My wife did not go with me, because she guessed (after a conversation she had with her brother) that the movie would seriously disturb her. When I came home, I told her to go see it--it's pretty novel to a coupla Hoosiers, and there's nothing too scary about 3 kids who got themselves very scared, very lost, and died of exposure.

When the movie started I was just rolling along, waiting for the witch to wreak havoc, when it occurred to me: there is really no reason to believe there's a witch out there. I don't necessarily believe any interpretation, and don't really care about choosing an explanation that fits the observables. The "death by machinations of a supernatural creep" interpretation is certainly not impossible if one is willing to suspend disbelief, which I am.

It's just not necessarily implied by the events, and to me, that was the point of the movie, whether the makers intended it or not. There are a few observables consistent with several different unobservable stories, and the combination of context expectation can make the vast majority (as far as I can tell) of moviegoers pick one interpretation over all others. The context of the movie--the documentary, the title--are the only things that create any ambiguity about the role of the supernatural being.
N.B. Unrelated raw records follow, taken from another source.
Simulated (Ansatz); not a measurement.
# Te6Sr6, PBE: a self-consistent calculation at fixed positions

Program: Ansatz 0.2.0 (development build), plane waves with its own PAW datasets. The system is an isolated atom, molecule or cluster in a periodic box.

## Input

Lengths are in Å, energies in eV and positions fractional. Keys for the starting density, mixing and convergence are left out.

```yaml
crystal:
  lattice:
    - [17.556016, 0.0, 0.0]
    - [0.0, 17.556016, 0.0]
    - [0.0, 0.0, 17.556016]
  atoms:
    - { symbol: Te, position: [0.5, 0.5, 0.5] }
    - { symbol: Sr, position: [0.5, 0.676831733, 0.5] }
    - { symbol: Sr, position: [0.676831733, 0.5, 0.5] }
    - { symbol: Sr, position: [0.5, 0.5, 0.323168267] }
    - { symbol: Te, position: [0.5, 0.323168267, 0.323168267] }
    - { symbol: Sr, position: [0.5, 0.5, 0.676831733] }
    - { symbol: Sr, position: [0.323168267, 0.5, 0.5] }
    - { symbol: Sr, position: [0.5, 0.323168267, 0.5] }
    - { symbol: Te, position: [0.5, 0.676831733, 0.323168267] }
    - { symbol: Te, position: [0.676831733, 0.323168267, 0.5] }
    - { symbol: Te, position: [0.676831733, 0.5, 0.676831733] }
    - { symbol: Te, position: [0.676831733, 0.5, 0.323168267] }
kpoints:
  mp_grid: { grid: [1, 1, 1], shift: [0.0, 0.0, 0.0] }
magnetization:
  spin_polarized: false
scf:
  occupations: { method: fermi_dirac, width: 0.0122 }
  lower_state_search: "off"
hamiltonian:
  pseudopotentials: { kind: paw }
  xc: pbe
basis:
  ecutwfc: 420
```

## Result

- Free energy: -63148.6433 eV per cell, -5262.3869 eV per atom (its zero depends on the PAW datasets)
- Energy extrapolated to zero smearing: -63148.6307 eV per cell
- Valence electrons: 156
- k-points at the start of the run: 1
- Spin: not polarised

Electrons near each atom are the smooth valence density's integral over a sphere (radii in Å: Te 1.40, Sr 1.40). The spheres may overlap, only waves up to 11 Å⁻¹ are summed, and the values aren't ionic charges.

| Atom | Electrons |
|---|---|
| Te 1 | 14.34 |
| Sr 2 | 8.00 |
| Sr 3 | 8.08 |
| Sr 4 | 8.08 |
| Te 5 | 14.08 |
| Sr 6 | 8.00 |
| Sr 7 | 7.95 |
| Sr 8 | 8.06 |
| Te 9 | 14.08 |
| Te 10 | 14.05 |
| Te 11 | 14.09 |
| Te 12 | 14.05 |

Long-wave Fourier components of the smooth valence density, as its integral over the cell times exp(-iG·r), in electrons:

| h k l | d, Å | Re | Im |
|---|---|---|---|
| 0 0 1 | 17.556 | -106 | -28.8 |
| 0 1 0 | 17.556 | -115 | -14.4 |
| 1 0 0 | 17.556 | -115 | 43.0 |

That very context then fills in all the gaps that it created, for without the context, the supernatural being does not figure in. Maybe exposure killed them, maybe garden variety loony, but not a witch. The context takes perhaps the most far fetched interpretation and makes it the natural one.

None of the events of the movie seems out of whack with the behavior of an animal and/or a frazzled Josh. I got home and per her conversation with her brother, my wife asked me about the bloody bag of teeth and eyes, the abduction of one of the campers, the attack in the basement of the house, etc. Of course I knew where by BIL thought he saw these things, but in the movie they are not so clear cut. They are just suggested by the belief that a witch wants to get the campers.

I find it highly implausible that Josh was abducted, as the campers were very sensitive sleepers. Mike and Heather weren't clearly attacked in the basement. I don't know what was in that flannel, but it didn't really look like teeth and/or eyes. Say, Josh, in his temporary hunger and dementia, gutted a mouse and wrapped it in a piece of his shirt, before he sought some "space," wandered off, and got himself separated.

So, I don't know what happened and don't care. Many things could've happened and that is the interesting part.

As for cellar's remark, that this movie just proves everything is marketing: well, that's kind of a throwaway comment. Hasn't there ever been a movie that failed in spite of a marketing blitz, or one that succeeded without it? (Of course one can then just say the marketing wasn't done *properly* on those failures, which makes this point of view that marketing is everything into an useless and unfalsifiable religious stance.) Anyway, maybe other people see something interesting about the movie or the way it's shot, even if cellar's friends don't.

as for the actors, they were certainly believable. *They* thought they were being fucked with, that much is clear.

I don't know whether that makes them good actors. Heather may be either a good actor or an excitable and supercilious city gurl. Same for Mike and Josh.

I don't think it's possible to tell whether someone is a good actor, in the sense of being able to convey things outside their own natural range of feelings by the vehicle of a character, until you've seen them in at least two productions. If you only see one, there is an identification problem.